Irrigation Controllers, Timers
Irrigation Controllers, Timers or Clocks. All three of these terms refer to the same piece of equipment, a device that controls the irrigation system and turns it on and off at a desirable time and operates the system for a preset period of time. The preferred term among professionals for this piece of equipment is controller.
There are two basic types of irrigation controllers, electromechanical and electronic. Both types do essentially the same thing, but each offers unique features and benefits that may be desirable depending upon the specific project.
First introduced in the 1940s and 1950s, electromechanical controllers are well-regarded as a dependable solution for irrigation systems. Driven by electric motors and gears these units offer exceptional reliability since they have very few sophisticated electronic components. Power outages have a limited effect on these controllers since the watering schedule is mechanically programmed into the unit. In other words, the controller is set by turning dials or flipping switches to select when watering will start, how long each zone will water and what days watering will occur. The watering program is not eliminated by power surges or outages, and backup batteries are unnecessary.
The down side of mechanical controllers is that they are very basic in their capabilities. Todays landscapers and water purveyors recommend that you water grass areas on separate zones from shrubs or groundcovers because of the different water use requirements of these plants. In addition, it is frequently recommended that specific areas of your landscape be watered at different rates or frequencies due to exposure to sun, poor drainage, or soil conditions. The typical mechanical controller lacks the ability to provide independent scheduling or accommodate these complex watering requirements.
Electronic controllers, on the other hand, have the capabilities to meet the needs of todays water conscious and sophisticated landscape designs. There is a wide selection of models with varying levels of complexity In recent years, irrigation equipment manufacturers have made significant improvements to make their electronic controllers simple to program while at the same time adding more features and programming flexibility. Controllers have taken on names that indicate their ease of operation, for example Rain Bird calls their unit the ESP Series, which stands for Extra Simple Programming. Hunter calls their controller the SRC, for Simple and Reliable Controller.
Today’s modern controllers can water given areas of the garden with the precision required by the most water conscious designer. In addition they can be programmed to apply water in short bursts, preventing run-off in the most steeply sloped areas.

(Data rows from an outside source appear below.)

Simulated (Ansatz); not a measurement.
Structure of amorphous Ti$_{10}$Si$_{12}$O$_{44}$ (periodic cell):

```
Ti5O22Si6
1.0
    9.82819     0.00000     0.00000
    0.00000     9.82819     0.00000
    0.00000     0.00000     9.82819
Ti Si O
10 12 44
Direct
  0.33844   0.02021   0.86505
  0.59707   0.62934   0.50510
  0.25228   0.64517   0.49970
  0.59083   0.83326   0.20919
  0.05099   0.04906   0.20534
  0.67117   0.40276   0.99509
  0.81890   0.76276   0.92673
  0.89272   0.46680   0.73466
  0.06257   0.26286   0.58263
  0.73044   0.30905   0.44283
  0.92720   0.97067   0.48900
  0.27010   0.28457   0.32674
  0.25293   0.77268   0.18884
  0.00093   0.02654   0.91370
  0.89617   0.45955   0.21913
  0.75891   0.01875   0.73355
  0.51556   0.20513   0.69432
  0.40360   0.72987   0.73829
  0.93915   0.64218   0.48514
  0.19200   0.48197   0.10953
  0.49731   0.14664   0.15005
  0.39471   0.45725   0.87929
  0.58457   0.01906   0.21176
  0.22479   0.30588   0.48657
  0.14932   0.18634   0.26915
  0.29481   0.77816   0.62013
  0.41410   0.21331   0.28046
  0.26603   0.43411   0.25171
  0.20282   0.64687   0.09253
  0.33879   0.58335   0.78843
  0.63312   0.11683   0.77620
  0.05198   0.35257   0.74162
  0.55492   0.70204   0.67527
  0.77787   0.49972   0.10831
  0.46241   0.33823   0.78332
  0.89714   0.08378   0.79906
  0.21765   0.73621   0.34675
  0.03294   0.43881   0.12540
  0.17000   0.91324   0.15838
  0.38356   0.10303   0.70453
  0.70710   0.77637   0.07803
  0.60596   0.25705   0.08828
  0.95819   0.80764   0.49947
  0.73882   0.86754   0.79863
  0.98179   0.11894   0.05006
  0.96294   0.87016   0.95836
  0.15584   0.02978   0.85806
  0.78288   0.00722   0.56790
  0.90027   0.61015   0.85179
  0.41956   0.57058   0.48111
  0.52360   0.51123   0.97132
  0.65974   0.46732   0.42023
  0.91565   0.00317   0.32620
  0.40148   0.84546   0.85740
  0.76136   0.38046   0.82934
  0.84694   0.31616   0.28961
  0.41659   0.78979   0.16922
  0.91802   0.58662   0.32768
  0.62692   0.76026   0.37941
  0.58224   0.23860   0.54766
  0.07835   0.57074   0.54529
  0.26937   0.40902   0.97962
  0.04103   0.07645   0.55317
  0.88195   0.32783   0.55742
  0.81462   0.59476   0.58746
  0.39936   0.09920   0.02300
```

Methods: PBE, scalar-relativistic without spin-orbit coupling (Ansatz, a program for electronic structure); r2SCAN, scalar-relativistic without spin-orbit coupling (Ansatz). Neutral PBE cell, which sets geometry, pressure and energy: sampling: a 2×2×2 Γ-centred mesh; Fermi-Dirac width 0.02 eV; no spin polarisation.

Only the imagination of the installing contractor or the end user limits the water saving capabilities of the typical electronic controller. Unfortunately, in many instances the programming capabilities are not utilized to their full potential. Often, users do not give careful consideration to the watering needs of the specific areas of their lawn or the programming changes that are necessary with the changing seasons. It is unfortunately common that many of the systems in operation today are applying water according to the original program set by the original installer, sometimes years earlier. As lawns mature and as trees grow in adjacent areas, there is a need to reprogram the controller to realize water savings, or make seasonal adjustments and apply water according to the needs of the plant material.
Special Note: Almost all electronic controllers require a 9 volt battery to retain their watering program during power outages. Consider changing that battery along with your smoke detector batteries once a year.